If there is one thing without which a backend application become completely non-functional then it has to be the database. Working in an E-Commerce Company our day to day life is more about fetching the data from the database, process it and send it to the caller service(Front End) which uses the data to display some handful of insights to the end-user.
Communication with the database is solely done by the backend services and working at scale one needs to know the underneath of how the communication happens and how connections are created or reused.
In this post, we will discuss three flags that define how MYSQL client library maintains and re-use the connections created by the application layer.
Before going deep into the functionality of each flag, let me first give you an overview of what happens if these flags were not in the picture.
In the end, I will describe one situation that made us realise how costly MYSQL connection is.
Problem Statement-1 (Opening and closing connections on the fly)
To describe this problem I would like to relate it to the concept of a contract employee. The reason behind the concept of Contract Employee is that once the employer is done with the work, they no longer require the services of the employee thus terminating the employee. But the problem with having a contractual employee is that every time a new employee had to be recruited, it requires lots of processes starting from searching for the candidate to interviewing and onboarding and all those other formal stuff. In the same way, creating a new connection on the fly for every new request requires a huge process which is a resource-intensive task.
To overcome this, instead of having 1000 new contractual employees for 1000 tasks, I will recruit 100 permanent employees and keep re-using them i.e once the work assigned to one employee is over we can assign the topmost pending task to the idle employee. In this way, we don’t need to recruit a new employee each time and can re-use the existing one. If each employee can be related to a new collection this concept of re-using connections is called a connection pooling. Ideally, the max number of connections in a pool will nearly be equal to the max number of concurrent connections so that no requests wait in a queue to be served.
Problem Statement-2 (Resource Leakage. Solved using max-open-connections)
Let’s say me as a developer keep creating a new connection to the database instance for every new request from the client and there are no limitations on the number of max connections that can be opened. In this case for every new connection that’s created to the database, a pointer to that opened connection resides at the application layer and after establishing some huge number of connections the DB gets bloated and will stop responding to applications anymore.

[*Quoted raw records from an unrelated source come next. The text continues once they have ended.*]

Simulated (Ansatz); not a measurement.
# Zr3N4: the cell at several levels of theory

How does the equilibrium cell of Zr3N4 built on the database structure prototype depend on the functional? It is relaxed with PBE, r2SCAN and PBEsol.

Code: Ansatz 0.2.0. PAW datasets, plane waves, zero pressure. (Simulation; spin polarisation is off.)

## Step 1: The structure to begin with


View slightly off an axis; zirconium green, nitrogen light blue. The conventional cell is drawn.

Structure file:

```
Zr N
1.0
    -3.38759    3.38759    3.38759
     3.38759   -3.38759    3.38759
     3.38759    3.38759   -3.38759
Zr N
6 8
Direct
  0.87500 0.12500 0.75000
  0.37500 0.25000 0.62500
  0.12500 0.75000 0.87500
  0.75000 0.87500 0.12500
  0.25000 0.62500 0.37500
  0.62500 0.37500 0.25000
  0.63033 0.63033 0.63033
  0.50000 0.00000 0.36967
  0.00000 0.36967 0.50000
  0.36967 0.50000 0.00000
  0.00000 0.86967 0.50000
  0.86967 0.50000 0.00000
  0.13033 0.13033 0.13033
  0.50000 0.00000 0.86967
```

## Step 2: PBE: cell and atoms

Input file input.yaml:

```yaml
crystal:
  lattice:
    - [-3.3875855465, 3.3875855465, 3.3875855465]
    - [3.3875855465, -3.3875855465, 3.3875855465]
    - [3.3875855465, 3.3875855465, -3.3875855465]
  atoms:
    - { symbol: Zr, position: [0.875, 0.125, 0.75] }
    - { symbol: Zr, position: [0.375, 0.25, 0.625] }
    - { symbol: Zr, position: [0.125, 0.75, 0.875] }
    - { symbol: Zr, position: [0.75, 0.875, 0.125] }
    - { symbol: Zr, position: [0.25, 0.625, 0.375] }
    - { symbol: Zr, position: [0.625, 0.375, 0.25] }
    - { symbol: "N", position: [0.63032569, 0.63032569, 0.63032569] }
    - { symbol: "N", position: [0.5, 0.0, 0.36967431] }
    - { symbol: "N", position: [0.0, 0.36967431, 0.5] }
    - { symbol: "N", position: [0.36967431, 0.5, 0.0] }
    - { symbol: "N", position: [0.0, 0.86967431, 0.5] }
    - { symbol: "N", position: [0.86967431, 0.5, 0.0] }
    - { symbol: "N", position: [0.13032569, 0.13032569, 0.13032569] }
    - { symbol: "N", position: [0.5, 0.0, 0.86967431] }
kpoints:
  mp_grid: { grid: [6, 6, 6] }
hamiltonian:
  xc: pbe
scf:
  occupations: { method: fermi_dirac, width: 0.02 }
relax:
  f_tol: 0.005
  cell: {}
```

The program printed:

Consider 3 applications are using the same database instance in production and just because of a mistake in one application not closing the opened connections and bloating the database which blocks the other two applications from contacting the database thus creating a butterfly effect.
Now let’s try and think about what could be an ideal solution in solving this problem.
I would go with having a constraint on the max number of open connections that the application can have at any instance of time. Consider we have set the max-open-connections to 200 and had never closed an opened connection, it only impacts that particular application which is the driving factor for the resource leak. After reaching a max of 200 connections no more additional requests will be served and thus providing an immediate insight to the development team on a possible memory leak without disturbing other services.
Problem Statement-2 (Proper Resource Usage. Solved using max-idle-connections)
Going back to the contractual employee example, we had recruited 100 permanent employees thinking that the organisation gets abundant work keeping the 100 employees busy all the time.
Consider this lockdown time where the number of tasks remains less than the number of employees. In this case, though many employees remain idle the employer still keeps paying the idle employees. Now the HR of the company thinks of a way to limit the max number of idle employees. So he/she puts a constraint saying, at any given point of time there shouldn’t be more than 20 idle employees.
When required tasks are less we got to eliminate as much fixed costs as possible. Same is the case with MYSQL Connections.
We at GoIbibo receive a huge number of requests during day time but very less number of requests during midnight. So is there any point to have the same number of open connections during the day and the night? Well, the answer is No. So with the help of max-idle-connections, we can notify the client SDK stating what’s the required state of idle connections.
Problem Statement-3 (Connection LifeTime)
Now we had limited the max number of idle connections from the application but databases don’t believe in Application Developers. As part of this, MYSQL DB has its own time-limit on how long a connection can be idle.
Let’s say the application set max idle connections to 20, out of which 10 connections aren’t being used for 28800 seconds as specified in timeout then MYSQL erases these connections from the backend without letting the application know about this.
Now on the next database-application handshake, the application sends an idle connection which is erased from MYSQL thus resulting in an INVALID CONNECTION ERROR.
Holy moly, how do we solve this?
Here comes the mysql-connection-lifetime property to our rescue. What this does is if I set mysql-connection-lifetime to < wait_timeout, this refreshes the connections as scheduled which flushes all existing connections as a scheduled job, thus we can avoid having idle connections waiting for more than wait_timeout period.
Problem Statement-4 (The cost of creating a new connection)
As I’ve promised at the start of this article, I am going to detail what’s the cost of creating a connection.
I keep hearing when people say creating a new connection on the fly is costly but I never understood what is meant by costly until I’ve experienced it live.
Our API’s are near to real-time with an SLA of 20 Milliseconds which includes a ton of database calls as well as request processing. So we had built a custom tracker module which tracks the execution time of each component and at the end, if the API takes more than 20ms, it logs the individual component execution time to the log aggregator(Sumologic in our case).
Once we integrated this logging module, we keep seeing a couple of requests to MYSQL taking more than 45ms. We then executed the same queries on our production databases which resulted in a response of lesser than 2ms.
Though if we consider the network as a bottle-neck, it shouldn’t take more than 10 ms. We debugged it for days and we gave up finally until a day I found a pattern on the timeouts.
Between each timeout that our log aggregator is reporting, there is at least 3 minutes difference. This is the same timeout period I’ve set to mysql-connection-lifetime. Which mean after every 3 minutes, the connections are getting refreshed and in the phase of creating new connections after the 3-minute timeout, the client is taking more than the said SLA. In our case, it is around 30–35 ms for creating a new connection. Once we extended the wait_timeout we had not seen the same problem ever since.